Dec. 12 (Bloomberg) -- The U.S. will import 2.8 percent more containerized goods next year, down from a previous forecast of 4.7 percent, The Journal of Commerce/PIERS said, blaming a “stubbornly slow” economic recovery.

The projected growth for next year would still be higher than this year’s estimated 2.2 percent gain, and a three-year contraction that ended with a 15 percent slump in 2009, according to data from Newark, New Jersey-based PIERS, a unit of UBM Global. Imports will reach 17.4 million twenty-foot-equivalent units next year, compared with 16.9 million in 2011.
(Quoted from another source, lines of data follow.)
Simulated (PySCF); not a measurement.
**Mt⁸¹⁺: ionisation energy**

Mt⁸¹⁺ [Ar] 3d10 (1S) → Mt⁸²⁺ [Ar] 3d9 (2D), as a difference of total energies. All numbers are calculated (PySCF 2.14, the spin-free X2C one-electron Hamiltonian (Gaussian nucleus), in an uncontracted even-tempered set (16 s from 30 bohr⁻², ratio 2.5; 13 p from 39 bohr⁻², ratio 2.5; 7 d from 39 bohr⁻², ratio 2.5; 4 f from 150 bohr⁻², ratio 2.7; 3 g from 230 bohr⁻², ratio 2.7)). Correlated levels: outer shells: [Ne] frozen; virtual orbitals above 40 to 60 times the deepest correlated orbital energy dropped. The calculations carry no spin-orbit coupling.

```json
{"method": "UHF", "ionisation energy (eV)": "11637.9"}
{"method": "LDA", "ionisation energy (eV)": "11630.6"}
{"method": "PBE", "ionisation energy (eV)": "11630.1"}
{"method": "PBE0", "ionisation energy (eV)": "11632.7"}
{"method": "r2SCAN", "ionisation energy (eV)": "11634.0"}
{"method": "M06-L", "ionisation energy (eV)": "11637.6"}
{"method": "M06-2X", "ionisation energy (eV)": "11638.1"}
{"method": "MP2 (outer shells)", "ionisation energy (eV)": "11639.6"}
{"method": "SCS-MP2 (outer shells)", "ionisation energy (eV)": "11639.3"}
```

“We still have an uncomfortably high unemployment rate, and sales of homes are still not as strong as we want them to be,” said Mario O. Moreno, an economist with The Journal of Commerce-UBM Global Trade based in Newark, New Jersey. “Those things affect imports because most of the items we import are consumer goods.”

The U.S. economy, the world’s largest, will expand 1.8 percent next year, compared with 1.5 percent in 2011, the Washington-based International Monetary Fund estimates. That compares with projected global growth of 4 percent. Unemployment is running at 8.6 percent, almost twice the 4.4 percent rate in mid-2007, Bureau of Labor Statistics data show.

Container Ships

The global fleet of container ships expanded 17 percent to a near-record 4,774 vessels in the past four years, data from IHS Fairplay show. The cost for taking a 40-foot container to the U.S. West Coast from Shanghai tumbled 28 percent $1,419 this year, according to data from London-based Clarkson Plc, the world’s biggest shipbroker. About $700 of that is a fuel surcharge, according to Copenhagen-based A.P. Moeller-Maersk AS.

Containerized imports from Asia to the U.S. West Coast will advance 2.7 percent next year, compared with an earlier estimate of 5.9 percent, The Journal of Commerce/PIERS predicts. That’s the world’s largest inter-regional trade lane for shipping manufactured goods such as furniture, televisions and car parts, according to Clarkson.

The London shipbroker cut its estimate for this year’s growth in trade on the Asia-to-U.S. route to 1.5 percent from 6.1 percent in November. The global trade prediction was cut to 8.3 percent from 9 percent.

World trade in goods and services will expand 5.8 percent next year, compared with 7.5 percent this year and 12.8 percent in 2010, the Washington-based IMF estimates.